Authorities in Western Australia say the 16-year-old boy had been part of a program to counter online deradicalization since he was 14.
The teenage assailant had told associates in a text message that he was going "on the path of jihad tonight for the sake of Allah."
Later, in the car park of a hardware store in the Western Australian city of Perth, he used a kitchen knife to stab a man. The 16-year-old boy was killed by police. His victim was wounded.
Authorities said the boy had voluntarily taken part in the government funded Countering Violent Extremism program since 2022 after he caused an explosion in a toilet at his high school.
He had received treatment for mental health issues as well as extremist tendencies.
Western Australia Police Commissioner Col Blanch told reporters the deradicalization program was "highly successful but, sadly, it's not perfect."
The project includes working with families, counselling, the involvement of religious leaders, and mental health components.
The program is based on the work of Youth Minister Anne Aly, the first female Muslim lawmaker to be elected to federal Parliament in Canberra.
She told the Australian Broadcasting Corp. that despite the death of the teenager she believes the deradicalization program is effective.
"We are always reviewing, as we should, practice in this space. But I will say that these programs work because I have seen them work," she said. "I do not think that we should be going, 'Oh, these programs do not work,' and walking away from them, but for the vast majority they do work."
Investigators have had found no connection between the boy shot dead in Perth and an alleged network of teenage extremists in Sydney, on the other side of the Australian continent.
There, a 16-year-old boy was charged with committing a terrorist act after a bishop and three other people were stabbed at a Sydney church on April 15.
In the investigation that followed, six more teenagers were charged with terror-related offenses.

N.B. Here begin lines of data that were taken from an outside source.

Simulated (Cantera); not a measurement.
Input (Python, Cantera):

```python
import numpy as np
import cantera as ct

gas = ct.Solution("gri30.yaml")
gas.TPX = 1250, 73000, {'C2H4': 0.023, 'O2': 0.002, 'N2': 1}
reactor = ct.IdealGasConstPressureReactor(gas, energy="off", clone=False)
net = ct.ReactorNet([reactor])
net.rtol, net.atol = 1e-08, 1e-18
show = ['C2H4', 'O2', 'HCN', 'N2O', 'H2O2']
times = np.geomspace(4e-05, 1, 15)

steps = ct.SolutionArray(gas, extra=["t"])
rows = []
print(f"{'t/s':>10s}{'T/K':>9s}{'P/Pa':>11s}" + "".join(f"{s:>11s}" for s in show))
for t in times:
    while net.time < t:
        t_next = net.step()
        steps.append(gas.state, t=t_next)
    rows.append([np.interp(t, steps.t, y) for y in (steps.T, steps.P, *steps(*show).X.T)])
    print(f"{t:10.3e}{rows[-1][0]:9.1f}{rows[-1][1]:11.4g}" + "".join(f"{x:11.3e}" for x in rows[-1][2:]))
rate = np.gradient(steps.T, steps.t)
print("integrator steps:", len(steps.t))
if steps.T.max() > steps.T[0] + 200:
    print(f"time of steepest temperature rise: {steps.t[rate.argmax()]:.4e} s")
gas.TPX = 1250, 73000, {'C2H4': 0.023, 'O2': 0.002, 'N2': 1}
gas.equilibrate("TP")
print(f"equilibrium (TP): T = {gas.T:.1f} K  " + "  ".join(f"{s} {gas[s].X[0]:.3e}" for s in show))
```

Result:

Australia has worked with the United States to build deradicalization programs in Indonesia for those convicted of terrorism-related crimes.
However, critics have said that some convicted militants have refused to take part in the voluntary schemes.
In Britain, there are several deradicalization initiatives for people who have been involved in extremist activity.
Programs designed to steer individuals away from militant ideology have been set up in other countries, including Pakistan, Germany and the United States.